The Value of Neo-Platonic Discourses: An Interview with Dr. Edward Butler

The Doric Temple of Athena Lindia, dating from about 300 BC in Lindos, Island of Rhodes, Greece. Photo by SaffronBlaze.

Any novice to the study of magic will eventually come upon Neo-Platonism, largely through the writing of Iamblichus in De mysteriis, translated in English as On the Mysteries. Ceremonial magicians, practitioners of magic schools, and astrological mages are all known to read or discuss De mysteriis at some point in their studies. In De mysteriis, Iamblichus mentions the cosmic mechanisms behind magic, in a work that largely argues that the only true good is union with the gods.¹ A contemporary and student of Porphyry, Iamblichus was one of the main philosophers in the Neo-Platonic tradition. Neo-Platonism was a major philosophical ideology from the third to eighth century AD. Not merely followers of Plato’s writings, Neo-Platonists immersed, borrowed, and unified nearly the entire Hellenic tradition of philosophy, religion, and literature, save the Stoic and Epicurean schools of thought.² They created an immense and intelligent system that analyzed a thousand years of intellectual culture and connected the science and ethics of Plato and Aristotle with myth, literature, and religious practice.³   

For any newcomer, understanding Neo-Platonic thinkers can be confusing. There are many concepts, the corpus is sizable, and one has to navigate a plethora of academic articles. So I thought it would be worthwhile to ask an expert about some of the questions that readers of Neo-Platonic literature might have. Dr. Edward Butler has been kind enough to discuss and shed light on Neo-Platonism and how modern people might make use of the ancient ideology. Butler has largely focused his academic career around Platonism. He received a doctorate from the New School for Social Research in 2004 for his dissertation The Metaphysics of Polytheism in Proclus. Since that time, he has written a number of online articles, published regularly in academic journals, and worked as an editor on academic volumes. His writing primarily focuses on Platonism, Neo-Platonism, and the polytheistic philosophy of religion. Most of this work is available on the Philosophy and Theology pages of his website. He also has a strong interest in Egyptian theology, and his site hosts the Theological Encyclopedia of the Goddesses and Gods of the Ancient Egyptians, with entries on over 150 Egyptian deities. 

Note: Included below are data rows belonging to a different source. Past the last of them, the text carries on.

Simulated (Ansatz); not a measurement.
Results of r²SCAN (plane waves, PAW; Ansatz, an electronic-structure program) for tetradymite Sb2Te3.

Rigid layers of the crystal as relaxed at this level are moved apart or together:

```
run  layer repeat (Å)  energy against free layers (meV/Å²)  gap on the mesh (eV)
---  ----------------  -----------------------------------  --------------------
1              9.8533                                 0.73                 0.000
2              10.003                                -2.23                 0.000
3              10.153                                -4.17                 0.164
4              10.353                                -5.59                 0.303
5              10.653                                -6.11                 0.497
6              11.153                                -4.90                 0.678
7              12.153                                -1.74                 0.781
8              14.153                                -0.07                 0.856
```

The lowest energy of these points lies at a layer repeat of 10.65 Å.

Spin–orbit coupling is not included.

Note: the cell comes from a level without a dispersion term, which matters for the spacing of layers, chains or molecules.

Mad Sage Astrology (MSA): Why do spiritual seekers of all stripes—magicians, occultists, astrologers, Christians—read the works of Neo-Platonic thinkers?


Edward Butler (EB): I think that there is a recognition that Platonism [Editor’s note: Neo-Platonism henceforth referred to as Platonism] provides a comprehensive approach more useful to the seeker than other forms of thought which might present themselves, so to speak, as candidates. There is a great deal of misinterpretation, of course, but I believe that there is also a glimmer of genuine recognition motivating them. I am sharply critical of the way in which Platonism was appropriated into the Western occult tradition, which followed in the footsteps of the earlier Christian appropriation of it, but I think that one could say this, at least, that there was some sense that Platonism had a value beyond what Christianity had made of it. We should remember that Platonism was also a major influence on other intellectual movements, such as American Transcendentalism, which were also questioning the boundaries of how “spirituality” had been defined and experienced.


MSA: What do you think the influence of Neo-Platonic thought was on grimoires and spiritual practices like the Golden Dawn?


EB: On the grimoire tradition, not very much. The heart of that tradition seems to have sprung virtually, if not literally, from the ethos of the Greek Magical Papyri, which has little Platonism in it. I’m basically in agreement here with the conclusions of my friend Jake Stratton-Kent, though he and I have some differences on broader issues of interpretation. As for the Golden Dawn, their system derives largely from Renaissance ceremonial magic, which incorporated a large dose of Christianized, and hence badly adulterated, Platonism. Jake is correct, I believe, to separate this heavily systematized tradition from the grimoires.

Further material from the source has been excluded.